This complies with the detailing rules given in [12,13] providing for minimum spacing between rebars, which in the case of self-compacting concrete is suggested to be 1.5 to 2 times the fibre length. The current study suggests that additional rules for minimum concrete cover should also be included in the design of combined reinforced and fibre-reinforced concrete structures.

3.4. Stiffness

Figure 10 and Figure 11 show that there is a negative influence of fibres on the axial stiffness of the tested specimens and also on the scatter of the results. The correlation between the fibre content and the relative overall stiffness calculated by (4) was analysed and the results are given in Figure 15. There is a very small or negligible correlation between the relative value of the overall stiffness and the amount of fibres observed. On average, the stiffness is smaller for specimens with fibres. The negative effect is more profound for samples with the smallest concrete cover (c = 30 mm), but in other cases the values of the correlation coefficients are small or have no statistical significance.
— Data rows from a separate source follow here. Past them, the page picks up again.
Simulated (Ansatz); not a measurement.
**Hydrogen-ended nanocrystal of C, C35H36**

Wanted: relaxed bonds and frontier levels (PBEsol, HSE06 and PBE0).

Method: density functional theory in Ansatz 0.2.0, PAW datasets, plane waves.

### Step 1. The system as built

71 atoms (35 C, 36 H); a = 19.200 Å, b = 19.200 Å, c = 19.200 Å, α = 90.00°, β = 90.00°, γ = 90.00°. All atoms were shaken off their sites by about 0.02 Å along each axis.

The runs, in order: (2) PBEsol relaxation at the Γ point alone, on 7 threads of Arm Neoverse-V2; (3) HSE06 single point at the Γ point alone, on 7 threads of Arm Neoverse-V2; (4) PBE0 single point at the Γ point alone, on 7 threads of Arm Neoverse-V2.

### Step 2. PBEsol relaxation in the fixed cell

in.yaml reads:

Judging from the test results of other authors, the stiffness of the compressed specimens is the same for both SFRC and normal concrete [3,8,9]. An interesting observation can be found in Ganesan’s study [5]. In contrast to normal reinforced concrete, there was a reduction of axial stiffness in the case of specimens with steel fibres, while confinement by stirrups was increased. The reduction in stiffness was despite the increase of the load-bearing capacity.

Analysis of variance (ANOVA) is used to estimate if fibres have had an influence on the scatter of the results. Variance between two parameters—coefficient of variation and presence of fibres—is evaluated. In the case of the overall stiffness, the F value is 11.67, which is greater than the critical value 5.317 (p-value: 0.0091 < 0.05). That suggests that the presence of fibres influences the scatter of the overall stiffness results. However, in the case of maximum force and ductility, no effect of the fibres on the coefficient of variation was found.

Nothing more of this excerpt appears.